By Zach Arnold | January 2, 2014
Unless there is a reversal in social policy towards dark money (the yakuza), the short answer is no.
Tuesday was the 10 year anniversary of the three major broadcast MMA shows in Japan that basically led to the eventual collapse of the industry. Why? Because the yakuza gangs that were fighting with each other went too far. It led to K-1’s yakuza fixer, Seiya Kawamata, cooperating with weekly magazine Shukan Gendai. You had Miro Mijatovic, super agent of Fedor & Mirko, threatened and eventually cooperating with the authorities who turned to Fuji TV and read them the riot act.
I had predicted in late 2005, when business was still booming for PRIDE, that they were toast. And I took enormous grief for that. But it happened. Fuji TV pulled the plug on the contract with PRIDE despite drawing 15 million-plus television viewers for shows. PRIDE ran a couple of shows in Japan, did well at Saitama Super Arena, but lost their ass financially and looked to flipped their assets. They used Ed Fishman, he of Las Vegas & Atlantic City gaming fame with Harrah’s, to get the UFC interested in buying the assets. The rest is history.
With PRIDE dead, K-1 was the only ballgame in town on national broadcast television. However, their plans melted away once their ratings declined. And K-1 is dead now, just like PRIDE.
I mention all of this because we are finding out, as time marches on, how rotten to the core these front operations really turned out to be. It’s not a surprise that they were rotten but it is a surprise that they were so predictable and so slow on the trigger to adapt. The reason they couldn’t adapt, of course, is because not one single person was controlling the action. In a new interview with Jeremy Wall’s MMA Chronicle site, Frank Shamrock dropped quite a bombshell. He claimed that Sony had a deal on the table with K-1. Such a business transaction would have kept K-1 afloat as a national player, for sure. Instead, Kazuyoshi Ishii & company dragged their feet and supposedly blew the deal.
Throw in the anti-yakuza banking laws in recent years that have been aggressively pushed and what you have is a Japanese combat sports scene that looks like the American scene in terms of high cost of entry and low possibility of success. This is why the scene in Japan is dead. Without the yakuza gangs financing operations, you can’t be a major player in terms of cash or ticket distribution.

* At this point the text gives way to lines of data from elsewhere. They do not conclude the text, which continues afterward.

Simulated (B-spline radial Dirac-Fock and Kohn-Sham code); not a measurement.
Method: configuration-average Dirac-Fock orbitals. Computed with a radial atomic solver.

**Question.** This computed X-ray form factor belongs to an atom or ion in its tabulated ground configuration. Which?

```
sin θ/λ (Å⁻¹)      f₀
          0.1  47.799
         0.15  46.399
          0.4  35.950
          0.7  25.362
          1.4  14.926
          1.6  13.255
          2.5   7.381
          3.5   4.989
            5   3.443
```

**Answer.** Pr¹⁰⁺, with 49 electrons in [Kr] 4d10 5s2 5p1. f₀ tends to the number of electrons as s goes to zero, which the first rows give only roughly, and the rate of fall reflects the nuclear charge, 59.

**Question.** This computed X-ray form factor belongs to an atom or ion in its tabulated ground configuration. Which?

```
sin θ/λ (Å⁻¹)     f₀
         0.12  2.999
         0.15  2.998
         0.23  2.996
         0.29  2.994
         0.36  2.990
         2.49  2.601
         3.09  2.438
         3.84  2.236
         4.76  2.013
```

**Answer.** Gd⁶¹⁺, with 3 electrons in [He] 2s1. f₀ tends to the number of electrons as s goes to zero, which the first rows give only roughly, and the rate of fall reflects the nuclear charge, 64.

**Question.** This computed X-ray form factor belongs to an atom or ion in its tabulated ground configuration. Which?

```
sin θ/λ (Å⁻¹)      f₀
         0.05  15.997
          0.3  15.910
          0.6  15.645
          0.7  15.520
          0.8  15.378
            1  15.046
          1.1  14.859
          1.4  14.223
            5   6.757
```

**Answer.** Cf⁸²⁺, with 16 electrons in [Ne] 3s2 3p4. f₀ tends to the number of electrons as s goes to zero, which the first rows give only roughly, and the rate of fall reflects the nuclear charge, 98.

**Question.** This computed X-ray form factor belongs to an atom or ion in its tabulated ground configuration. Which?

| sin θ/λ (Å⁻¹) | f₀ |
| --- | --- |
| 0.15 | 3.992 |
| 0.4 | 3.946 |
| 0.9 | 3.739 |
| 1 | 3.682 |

The only person left running shows in Japan on New Year’s Eve is Antonio Inoki. His latest show in Tokyo at Ryogoku Kokugikan involved the same cast of characters he’s been parading around for a decade. The main event featured Satoshi Ishii pummeling Kazuyuki Fujita. A cameo by Fedor drew the only mass media attention in the newspapers. Why is Inoki still running shows? Two reasons: 1) he’s back in the saddle as a politician and 2) he’s still heavily backed by the North Korean government. There isn’t a dictator this man hasn’t tried to make a deal with or try to do a photo-op with in the press. If Inoki didn’t have this current support, he wouldn’t even be running events any longer. 10 years ago when there was the Inoki Bom-Ba-Ye event at Kobe Wing Stadium, he wasn’t even involved in the event operations. He was simply a face, a front man.
10 years after the hybrid events blew up television ratings and competed with heavy hitters on New Year’s Eve, the only combat sports programming left was on TV Tokyo and the boxing show drew a 5.1% rating. The unstoppable Kohaku (red & white) music program drew a 44.5% rating on NHK and Nippon TV drew an early rating of 19.8% and 17.2% later rating for their Downtown show. Tokyo Broadcasting System drew a 14.5% rating for their Kyokugen 2013 sports program.
The NYE MMA shows used to compete with these kinds of numbers.
I provide all of this as the background for the Press Row show I recorded with Jordan Breen at Sherdog. I thought it was one of the most interesting back-and-forths about MMA in a long time because the conversation was heavy on the history and melancholy on the future. There were so many great moments from the past NYE events that you almost have to have a checklist to run through to remember the moments. The UFC does a great job with their year-end PPVs but the one thing they don’t do well is transcend culture with their events. A UFC event is a UFC event. You either love it or you hate it. There’s no appealing to Grandma Tanaka. There’s no broadcast network appeal. The UFC is a cable and PPV product, its base is heavily male in the 18-34 year old demographic, and they will travel wherever the product goes. But there isn’t a gigantic ceiling nor is there a collapsing floor.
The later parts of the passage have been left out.